12 December 2008

Did you really think we were done with ducks?

And yes, I have acquired a few more into the collection.

The bad news on that front is that retailers like Cost Plus Imports have figured out that there are big time rubber duckie collectors and they are no longer discounting the seasonal/holiday themed duckies. The good news is that they aren't ratcheting up the regular retail pricing.

Now, onto the knitted ducks part of our programme.

Photos and blog postings about the duck additions and the square progress will be in a forthcoming blog posting or three.

One of many things I wasn't crazy about in the original McTague pattern and finished duck was the lack of separation between the leg and the foot of the duck.

To be fair, the original pattern did not work foot and leg in one piece, but even with the knit and sew story, the foot and leg's stuffing flowed as one and that leaves us with a duck who seems to be continuously on webbed pointe.

I'd already decided that I wanted the feet to be a bit less "stuffed" than the legs and created a template to cut some quilt batting in the general shape I wanted the foot to take.

As things worked out, I augmented the double thickness of quilt batting with a bit of ploy-fil to get the "just right" foot look I was after.

The executive summary of what I did was that I used crochet and the "wrong side" of the work to my advantage and achieve the sort of thing I would have worked external stitching to delimit the planes back in the day when I doing soft sculpture with a needle and thread rather than two needles and yarn (with the odd crochet hook into the mix).

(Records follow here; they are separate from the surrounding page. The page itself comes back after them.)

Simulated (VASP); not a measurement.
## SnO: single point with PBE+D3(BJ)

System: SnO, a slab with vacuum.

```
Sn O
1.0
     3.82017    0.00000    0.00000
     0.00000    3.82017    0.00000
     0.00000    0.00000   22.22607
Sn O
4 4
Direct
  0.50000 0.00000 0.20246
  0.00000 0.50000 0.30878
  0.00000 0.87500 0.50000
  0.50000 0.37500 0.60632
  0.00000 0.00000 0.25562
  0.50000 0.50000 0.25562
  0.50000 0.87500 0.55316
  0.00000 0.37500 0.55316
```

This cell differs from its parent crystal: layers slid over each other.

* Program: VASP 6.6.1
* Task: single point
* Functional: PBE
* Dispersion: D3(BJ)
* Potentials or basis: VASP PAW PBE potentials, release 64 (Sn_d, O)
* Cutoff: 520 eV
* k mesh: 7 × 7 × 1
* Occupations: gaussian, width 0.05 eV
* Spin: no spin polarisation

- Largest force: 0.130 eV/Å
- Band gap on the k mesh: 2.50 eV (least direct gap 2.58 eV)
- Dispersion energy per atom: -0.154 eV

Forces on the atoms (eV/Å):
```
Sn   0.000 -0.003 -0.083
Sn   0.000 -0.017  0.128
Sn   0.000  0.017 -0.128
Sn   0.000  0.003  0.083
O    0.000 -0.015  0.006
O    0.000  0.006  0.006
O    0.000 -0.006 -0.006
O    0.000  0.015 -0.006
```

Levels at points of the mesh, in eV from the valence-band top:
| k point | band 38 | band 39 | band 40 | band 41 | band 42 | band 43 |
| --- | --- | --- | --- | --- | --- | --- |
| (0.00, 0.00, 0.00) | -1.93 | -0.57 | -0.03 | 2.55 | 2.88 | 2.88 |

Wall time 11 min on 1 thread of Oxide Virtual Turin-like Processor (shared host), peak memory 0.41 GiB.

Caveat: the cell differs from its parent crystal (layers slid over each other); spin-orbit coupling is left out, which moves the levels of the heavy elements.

The somewhat more detailed bit is that I sewed the legs to the body and stuffed them. I squished, I fussed, I stuffed some more and when I was happy with it, I shoved all the leg stuffing up into the leg bit.

In my case that was the end of the decreases, in another that might be start of increases or where the bits were sewn together.

In any event, I turned the foot bit inside out and single chain crocheted the adjacent garter ridges to each other. In doing that, I created an invisible, but highly functional, channel/seam between the leg and foot.

I could then stuff foot separated from leg. Just because, I continued the crochet rather than sew bits together but did add a bit of sewing to cinch up and heighten the webbed illusion of the foot.

If I were doing soft sculpture or puppets, I would secure the two resulting planes together with a few basting stitches to keep foot and leg -- if not perpendicular -- at least not parallel.

In a full confession/disclosure mode, my end product duck has less than symmetric feet and less than symmetric eyes but he's damned cute.